Obelisk of Axum

The Obelisk of Axum is a 1700-year-old, 24-meters (78-foot) tall granite obelisk, weighing 160 tonnes. It is decorated with two false doors at the base, and decorations resembling windows on all sides. The obelisk ends in a semicircular top part, which used to be enclosed by metal frames.


The obelisk was carved and erected in the town of Axum (in modern-day Ethiopia) during the 4th century by subjects of the Kingdom of Aksum, an ancient Ethiopian civilization. Later, it collapsed down, breaking into three parts, probably after an earthquake (Axum in located in a seismical zone). In these conditions, it was found by Italians soldiers at the end of 1935, after the Italian conquest of Ethiopia. In 1937, it was looted as prey of war and moved to Rome by the fascist regime, who want to commemorate the conquest of Ethiopia and the birth of the ephemeral "new Roman empire" (see Italian Empire), who actually lasted for only 6 years (5 May 1936 marshal Badoglio enter in Addis Ababa, 5 May 1941 Emperor Haile Selassie reenter in Addis Ababa). The steel was cut into six sections and dragged by hundreds of Italian and Eritrean soldiers (for more than two months) to the port of Massawa. It arrived via ship to Naples (on a boat called Adua), on March 27 1937. Then it was transported to Rome, where it was reassembled and placed on October 28 1937 in Porta Capena square, commemorating the 15th anniversary of the March on Rome, in front of the Ministry for Italian Africa (later the headquarters of the United Nations's Food and Agriculture Organization) and the Circus Maximus. These operations were coordinated by Ugo Monneret de Villard. Together with the obelisk of Axum, also arrived in Italy the Lion of Judah, symbol of the Ethiopian monarchy, which was exposed in front of Termini railway station. In a 1947 UN agreement, Italy agreed to return the obelisk to Ethiopia, obviously with the other prey of war, the Lion of Judah. Instead of the latter, which was actually returned in 1947, little action was taken to return the obelisk for more than 50 years, also in consequence of the considerable technical difficulties related to such a transport.

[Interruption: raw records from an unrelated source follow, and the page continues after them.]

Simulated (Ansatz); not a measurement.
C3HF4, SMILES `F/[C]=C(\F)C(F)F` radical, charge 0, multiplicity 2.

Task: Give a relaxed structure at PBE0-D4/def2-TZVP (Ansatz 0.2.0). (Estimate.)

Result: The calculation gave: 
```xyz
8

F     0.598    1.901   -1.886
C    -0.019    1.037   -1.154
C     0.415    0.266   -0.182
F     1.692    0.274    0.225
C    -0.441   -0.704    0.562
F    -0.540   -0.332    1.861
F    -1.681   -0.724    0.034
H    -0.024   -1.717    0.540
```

After years of pressure, the Italian government agreed, in April 1997, to its return. The first steps in dismantling it were taken in November 2003, with the intent to ship the obelisk back to Ethiopia in March 2004. However, the repatriation project encountered a series of obstacles: the runway at Axum Airport was considered too short for a cargo plane carrying even one of the thirds into which the obelisk had been cut; the roads and bridges between Addis Ababa and Axum were thought to be not up to the task of road transport; and access through the nearby Eritrean port of Massawa – which was how the obelisk originally left Africa – was impossible due to the strained state of relations between Eritrea and Ethiopia.

Another reason for the delay in returning the obelisk from Italy to Ethiopia in 2004 was because of Italy's claim of not having the money to pay for the transportation. Attempt to get help from the United States was unsuccessful as Americans claimed that their planes were tied up in the war in Iraq. Numerous attempts by Professor Richard Pankhurst, who spearheaded the campaign to return the obelisk, remained unsuccessful until an American-Ethiopian threatened the Italian government with the option of raising the money on the Net.

The runway at Axum airport was then upgraded especially to facilitate the return of the obelisk. The dismantled obelisk remained sitting in a warehouse near Rome's Leonardo Da Vinci International Airport, until 19 April 2005 when the middle piece was repatriated by use of an Antonov An-124, amidst much local celebration. The second piece was returned on 22 April 2005, with the final piece returned on 25 April 2005. The obelisk remained in storage while Ethiopia decided how to reconstruct it without disturbing other ancient treasures still in the area. Observations at the site in Axum in March 2007 revealed that the foundation has been poured for the re-erection of the obelisk near King Ezana's Stele. Reassemby began in June 2008 and the monument was resurrected in its original home and unveiled on 4 September 2008.

Several other similar obelisks exist in Ethiopia and Eritrea, such as the Hawulti in Metera. Like the Obelisk of Axum, the other obelisks have a rectangular base with a false door carved on one side.